Challenges for Cybertruck
Musk also acknowledge that the pickup’s unusual design will make the launch a challenge.
“It’s such a new architecture. It’s going to be a great product. It might, I think, be our best product ever,” he said. “But there’s a lot of fundamentally new design ideas …. So there’ll probably be challenges because there’s so much unexplored territory.”
In a tweet recently he said Tesla will open up its supercharger network to electric vehicles from other automakers later this year. While he still didn’t have details, he said the plan to do that will lower charging costs for Tesla customers. And he said it’s in keeping with the company’s overall mission to convert the world from gasoline powered cars to EVs.
“Our goal is to support the advent of sustainable energy,” he said. “It is not to create a walled garden and use that to bludgeon our competitors, which is sometimes used by some companies.”
While Musk thinks full-self-driving subscriptions will produce significant revenue starting next year, “right now … does it make sense for somebody to do FSD subscription? I think it’s debatable.”
Small loss on bitcoin holdings
“While supply chain issues remain, it appears to be moderating heading into the next six to nine months,” said Ives. He said the report should confirm those expecting Tesla to hit full-year sales of 900,000 vehicles, up from the 500,000 it sold in 2020. It sold 386,000 cars in the first half of this year, more than double what it sold in the first half last year.

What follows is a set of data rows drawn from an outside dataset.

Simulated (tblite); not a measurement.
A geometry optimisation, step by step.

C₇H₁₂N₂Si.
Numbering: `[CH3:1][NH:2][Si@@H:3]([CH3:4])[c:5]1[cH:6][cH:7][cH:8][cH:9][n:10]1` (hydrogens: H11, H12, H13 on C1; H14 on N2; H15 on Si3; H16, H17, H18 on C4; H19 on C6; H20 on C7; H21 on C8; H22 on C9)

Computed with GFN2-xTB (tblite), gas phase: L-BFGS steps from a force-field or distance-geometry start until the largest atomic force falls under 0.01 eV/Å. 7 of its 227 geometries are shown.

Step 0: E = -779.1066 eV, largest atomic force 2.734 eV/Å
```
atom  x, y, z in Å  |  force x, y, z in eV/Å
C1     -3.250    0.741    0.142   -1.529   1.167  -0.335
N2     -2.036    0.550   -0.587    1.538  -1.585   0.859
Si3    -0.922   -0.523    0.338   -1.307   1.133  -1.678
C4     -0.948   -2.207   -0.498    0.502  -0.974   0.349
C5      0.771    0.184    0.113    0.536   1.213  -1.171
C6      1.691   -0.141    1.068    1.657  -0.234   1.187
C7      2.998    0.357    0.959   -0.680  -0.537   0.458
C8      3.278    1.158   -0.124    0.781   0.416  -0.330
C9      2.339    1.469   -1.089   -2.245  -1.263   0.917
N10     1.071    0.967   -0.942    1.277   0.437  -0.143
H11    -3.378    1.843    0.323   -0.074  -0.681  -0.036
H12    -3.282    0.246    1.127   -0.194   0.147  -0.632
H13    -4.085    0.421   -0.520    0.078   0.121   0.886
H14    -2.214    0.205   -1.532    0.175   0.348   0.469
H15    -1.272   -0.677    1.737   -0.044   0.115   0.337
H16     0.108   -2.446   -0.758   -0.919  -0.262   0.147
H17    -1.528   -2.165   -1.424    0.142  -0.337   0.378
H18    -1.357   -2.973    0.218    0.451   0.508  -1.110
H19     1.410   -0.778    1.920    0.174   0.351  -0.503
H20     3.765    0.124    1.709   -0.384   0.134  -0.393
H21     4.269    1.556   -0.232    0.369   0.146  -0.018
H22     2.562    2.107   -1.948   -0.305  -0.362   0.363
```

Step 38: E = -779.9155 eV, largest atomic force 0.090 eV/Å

“The automaker benefited from record sales and reduced internal costs to overcome rising material costs and a $23 million bitcoin ‘impairment,'” said Karl Brauer, executive analyst at iSeeCars.com. “Tesla’s numbers, beating estimates by a healthy margin, confirm strong global demand for EVs continues, enough to more than offset Tesla’s near-term challenges.”
One of his last quarterly calls
“If I’m doing interviews and I can’t do actual other work,” he said. “I only have so much time in the day.”
“I’ll do the annual shareholder meeting, but I think going forward, I will most likely not be on earnings calls unless there’s something really important that I need to say.”